Roughly $9 trillion of US debt is held abroad, raising concerns over exposure as global market nerves grow
The United States’ heavy dependence on foreign financing is facing renewed scrutiny amid rising geopolitical tensions and growing unease among global investors over President Donald Trump’s policy posture, according to reports by Reuters and the South China Morning Post (SCMP).
The US owes around $9 trillion to foreign creditors, a level some analysts have described as an “enormous vulnerability” for Washington, especially as several major economies find themselves at odds with Trump’s increasingly confrontational foreign policy agenda.
Investor nerves have been rattled in recent months by Trump’s remarks on Greenland and renewed tariff threats against allies and rivals alike—moves that critics argue risk destabilising the existing global order. Market participants say these developments are prompting a reassessment of US assets, long regarded as the world’s safest haven.
Signs of caution are already emerging. Denmark’s largest pension fund has sold roughly $100 million worth of US Treasury bonds, a move it said was driven by portfolio considerations rather than politics. At the same time, bond giant PIMCO has begun pivoting away from US assets, citing concerns over valuations and policy uncertainty, according to people familiar with its strategy.
Trump’s repeated public attacks on Federal Reserve chair Jerome Powell have further unsettled investors, raising questions about central bank independence—another cornerstone of confidence in US financial markets.
China and economists raise red flags
Concerns over America’s fiscal trajectory have also been voiced openly in China. Huang Yiping, an adviser to the People’s Bank of China, warned this week that the US debt burden may be on an unsustainable path.
“I’ve heard so many people telling me that [debt] as a share of GDP has been rising and probably will continue to rise. That’s probably not sustainable,” Huang said at an academic forum on the Chinese and American economies organised by the East Asian Institute at the National University of Singapore.
Huang added that the current institutional setting in the US and the style of presidential policymaking made meaningful fiscal discipline unlikely in the near term .
Speaking at the same forum, Harvard economist Jason Furman said the US fiscal outlook was “clearly too large” in deficit terms and that the debt trajectory was increasingly “unsustainable.”
Furman noted that if Washington were to rein in its budget deficit, about half of the adjustment would likely show up in the current account. Otherwise, raising savings or curbing imports would require weaker economic activity, he said.
According to data from the US Congress Joint Economic Committee, total US government debt rose to $38.4 trillion by the end of 2025, up about $2.23 trillion from a year earlier. Despite the scale, Furman noted that neither voters nor policymakers appear particularly alarmed.
China, one of the world’s largest holders of US government debt, has also been trimming exposure. Its holdings fell to $682.6 billion in November, the lowest level since 2008, down from $688.7 billion in October. China slipped to third place among foreign holders in March, behind Japan and the United Kingdom, continuing a gradual decline that began during Trump’s first term.

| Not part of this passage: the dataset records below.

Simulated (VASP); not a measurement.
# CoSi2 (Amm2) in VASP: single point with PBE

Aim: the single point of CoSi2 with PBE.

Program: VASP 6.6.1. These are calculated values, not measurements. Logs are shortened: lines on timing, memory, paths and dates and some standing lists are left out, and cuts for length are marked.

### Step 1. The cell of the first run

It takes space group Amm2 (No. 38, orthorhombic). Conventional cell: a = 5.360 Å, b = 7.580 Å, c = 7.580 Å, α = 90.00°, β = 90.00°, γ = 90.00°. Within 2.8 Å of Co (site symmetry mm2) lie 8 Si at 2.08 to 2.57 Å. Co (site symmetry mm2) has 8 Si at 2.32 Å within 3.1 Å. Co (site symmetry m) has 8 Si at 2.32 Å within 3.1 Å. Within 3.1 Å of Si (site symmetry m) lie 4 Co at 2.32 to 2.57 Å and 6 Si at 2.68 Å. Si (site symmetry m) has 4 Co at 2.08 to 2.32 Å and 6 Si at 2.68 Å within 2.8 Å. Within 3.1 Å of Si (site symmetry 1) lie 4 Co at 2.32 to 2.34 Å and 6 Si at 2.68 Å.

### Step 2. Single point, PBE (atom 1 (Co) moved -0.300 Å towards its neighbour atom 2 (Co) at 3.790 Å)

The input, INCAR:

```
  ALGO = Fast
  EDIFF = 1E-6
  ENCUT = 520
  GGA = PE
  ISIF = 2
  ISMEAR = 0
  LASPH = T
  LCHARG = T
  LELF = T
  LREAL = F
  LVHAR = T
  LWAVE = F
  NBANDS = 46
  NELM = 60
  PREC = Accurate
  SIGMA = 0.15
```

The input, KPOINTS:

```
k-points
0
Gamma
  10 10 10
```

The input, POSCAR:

“The United States is an enormous debtor country,” he said. “China is, at least on a flow basis annually, a growing, enormous creditor country with that growing.”
For global investors, Trump’s policy unpredictability, rising US debt, and mounting geopolitical frictions are strengthening the argument for greater diversification away from US assets. While the dollar and Treasuries remain dominant, recent developments suggest that confidence long assumed to be unconditional is increasingly being tested, analysts told Reuters.